There are different ways to approach your workday and make sure you get stuff done. From cutting out small chunks of time to organising your tasks by importance, let’s go through a few focus techniques to help you be productive.
The pomodoro technique
Named after a tomato shaped egg timer, the pomodoro technique is very straightforward: set the timer for 25 minutes and only work on your agreed task for those 25 minutes. No distractions, no emails, no pings on your phone, just 25 minutes of getting your head down.
It’s surprising how far you can get with 25 minutes of undivided attention. Once the timer goes, have a 5 minute break. Rinse, repeat.
If you’re up to it you can test yourself with longer timespans, but make sure to take regular breaks, atleast once an hour. The technique is set up to give you moments to be distracted before focusing again. Trying to focus continuously can be extremely energy draining and won’t last the whole day.
Time blocking
Similar to the pomodoro, time blocking is all about scheduling your day in small time blocks, and assigning a few of these per tasks. If you use 15 minutes increments, you might have 2 blocks for email in the morning, and another at 2pm. In between there is no checking your email or sending a quick reply: you are focusing on your other time blocked tasks.
Starting your day with time blocking, or even ending your day with planning the next, removes all doubts about what your purpose is for the day. Allow for regular small breaks and bigger breaks such as lunch time. If your job changes quite often allow some overflow time to pick up sudden tasks, but keep focus on your main tasks for the day.
Time blocking is also known as time boxing, revolving around you setting boundaries for a task. Giving a time limit to a task not only makes it more achievable, you are more driven to fill up (and possibly finish) the task in the allotted time. It’s not so much about finishing the task, as making it easier to achieve and more manageable.
Eat the frog
An expression attributed to many people by now, but originated by Mark Twain, “eat the frog” refers to that hard task you don’t really want to do. If you need to eat a frog, you might as well get it over with first thing.
It allows you to start fresh, and once you have eaten the frog (or finished that big report), everything else feels a lot easier. You don’t work the entire day with this dreaded task hanging over your head, and you kick the day off with feeling massively productive after your first frog task.
Scheduling your day the night before, prioritising your frogs and main three tasks firsts will help increase your productivity, and make your work feel more rewarding. Be careful not to plan the whole week ahead: eat your frogs one day at a time.
Use the Eisenhower matrix
If you’re not sure about your frogs, or have many smaller tasks that you don’t know how to prioritise, consider aligning them on the Eisenhower matrix. Following to axis you need to decided if your task is urgent or not, and if it’s important or not.
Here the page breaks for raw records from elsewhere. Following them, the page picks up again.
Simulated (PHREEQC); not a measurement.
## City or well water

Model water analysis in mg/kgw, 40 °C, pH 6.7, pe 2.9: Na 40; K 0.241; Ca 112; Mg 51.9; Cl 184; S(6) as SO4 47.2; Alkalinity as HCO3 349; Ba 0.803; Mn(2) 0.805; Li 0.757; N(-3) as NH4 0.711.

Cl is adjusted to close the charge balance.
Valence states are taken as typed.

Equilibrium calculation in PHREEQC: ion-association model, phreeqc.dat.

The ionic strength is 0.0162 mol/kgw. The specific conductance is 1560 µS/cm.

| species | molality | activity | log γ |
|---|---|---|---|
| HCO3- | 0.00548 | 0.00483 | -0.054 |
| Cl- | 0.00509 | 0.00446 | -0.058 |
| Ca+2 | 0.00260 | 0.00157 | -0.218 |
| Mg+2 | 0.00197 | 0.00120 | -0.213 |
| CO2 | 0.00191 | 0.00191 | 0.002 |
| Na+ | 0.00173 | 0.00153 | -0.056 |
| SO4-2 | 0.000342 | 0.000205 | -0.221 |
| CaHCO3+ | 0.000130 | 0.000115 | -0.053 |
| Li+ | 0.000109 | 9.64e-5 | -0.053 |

You’ll quickly find that if your honest, everything may feel urgent, but only a few tasks are. Similarly, importance is also inflated by yourself (or other people!).
Set out your tasks and prioritise them accordingly. Not everyone can delegate tasks, but they are clearly not your first priority; use eat the frog and time blocking to go through your do’s and delegates.
What NOT to do to stay productive:
- Don’t allow distractions. Phone, email, slack, teams; use the “busy” function and silence mode to give yourself some true focus time. You can always check in on your breaks.
- Don’t multitask: it’s been proven not to work, which is why all these techniques are about focusing on one thing at a time. That includes your email inbox or making your lunch.
- Don’t plan a day full of meetings. Meetings take more energy than you think, and if you have them back to back you won’t have time to reset, let alone do your day to day tasks.
- Don’t beat yourself up. Be kind and compassionate to yourself if you’re having a bad day, or if your planning completely went off the rails. You’re human, and things don’t always go to plan. Take a deep breath and start afresh the next day.
Staying productive can be difficult, especially when working from home. Finding a technique that works for you and your energy throughout the day can really help you maximise your productivity.